More drill scrutiny urged as Australia gets report

The investigative report on an oil rig leak off Australia last year that was strikingly similar to the Gulf Coast spill likely won’t be public for weeks, but conservationists and experts say it’s clear already such drilling projects need far greater scrutiny.

The government received the final report Friday, but Resources Minister Martin Ferguson, who commissioned the inquiry, said he would seek legal advice to ensure that making the report public would not jeopardize any future court cases.

“I am bound to give consideration to advice from the Australian Government Solicitor to ensure that in the handling of this report, I do nothing to prejudice the conduct of further investigations” his statement said.

The West Atlas rig and Montara wellhead platform in the Timor Sea off northwest Australia began leaking last August at a relatively shallow 650 feet (200 meters) beneath the sea. More than 400 barrels of oil a day stained the coasts of Indonesia and East Timor before mud pumped through a relief well shut off the deepwater spigot 11 weeks later.

The much graver leak off the southern U.S. coast is pumping between 1.47 million and 2.52 million gallons a day into the Gulf of Mexico. The leak that started in April occurred much deeper at 5,000 feet (1,520 meters).

Halliburton, a Texas-based global oil field services provider, was the contractor that provided cement seals for both BP’s Deepwater Horizon rig in the Gulf of Mexico and for the West Atlas rig in Timor Sea operated by PTTEP Australasia, a unit of Thailand’s PTT Exploration & Production Plc.

Greg Bourne, a former senior BP executive who is now the chief executive of the conservation group WWF-Australia, said the Australian investigative report should be released by early next week so that the industry could learn from the mistakes.

“Absent that knowledge and those learnings being made available, should an accident occur, that would be a travesty of justice,” Bourne said.

He expected investigations of both disasters would reveal design faults and cementing mistakes as well as procedural and regulatory failures.

“There are standards of good oil field practice and what we can begin to surmise is that they weren’t adhered to either in Australia or the Gulf of Mexico,” Bourne said.

But he said there were no lessons to be learned on how to plug the Gulf of Mexico flow, because the circumstances and technologies were too different.

Commissioner David Borthwick examined the adequacy of the response to the West Atlas leak and the effectiveness of the regulatory regime in preventing such disasters in the future.

Two Halliburton cementers David Doeg and Peter Geste testified during the hearing.

But the inquiry primarily focused on the role of PTTEP.

Elmer Danenberger, a retired U.S. regulator of the offshore oil and gas industry in the Gulf of Mexico who recently gave evidence at congressional hearings into the ongoing Deepwater Horizon disaster, wrote in a submission to the Australian inquiry that the West Atlas blowout “appears to have been entirely preventable if internationally accepted practices were followed.”
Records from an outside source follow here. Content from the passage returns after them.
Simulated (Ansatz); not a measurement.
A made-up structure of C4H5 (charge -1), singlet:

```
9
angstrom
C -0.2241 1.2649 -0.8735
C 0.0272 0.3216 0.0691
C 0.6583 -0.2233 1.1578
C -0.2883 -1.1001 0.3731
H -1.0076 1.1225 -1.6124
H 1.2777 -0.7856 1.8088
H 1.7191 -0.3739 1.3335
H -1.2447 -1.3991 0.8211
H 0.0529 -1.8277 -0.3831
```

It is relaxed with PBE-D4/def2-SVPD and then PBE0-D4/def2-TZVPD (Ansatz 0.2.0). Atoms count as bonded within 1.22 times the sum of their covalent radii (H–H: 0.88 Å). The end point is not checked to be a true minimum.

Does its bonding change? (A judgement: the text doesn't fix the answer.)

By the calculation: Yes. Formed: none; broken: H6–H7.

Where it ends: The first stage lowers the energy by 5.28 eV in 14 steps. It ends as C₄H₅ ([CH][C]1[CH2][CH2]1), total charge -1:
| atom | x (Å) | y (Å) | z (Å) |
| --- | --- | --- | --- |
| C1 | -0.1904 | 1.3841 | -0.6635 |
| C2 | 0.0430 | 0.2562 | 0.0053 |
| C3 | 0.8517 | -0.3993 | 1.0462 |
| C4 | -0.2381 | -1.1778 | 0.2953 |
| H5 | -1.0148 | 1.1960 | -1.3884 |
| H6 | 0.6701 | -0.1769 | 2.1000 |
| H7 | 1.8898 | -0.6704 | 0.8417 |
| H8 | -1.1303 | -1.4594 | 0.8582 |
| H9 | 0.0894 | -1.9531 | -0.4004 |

Danenberger was not called to testify.

Tina Hunter, an expert on energy law at Australia’s Bond University who followed the Australian hearing, said Halliburton should be held responsible for incorrectly signing off on the West Atlas well shoe as being cemented properly.

“Both cases have similarities in that we have these oil spills that occur and then there doesn’t seem to be any contingency planning to stop the spill at its source,” Hunter said.

Halliburton official Tommy Roth told a Louisiana state Senate hearing on Thursday that a test needed to determine whether the Deepwater Horizon well had been properly sealed with cement was not done on the day it exploded.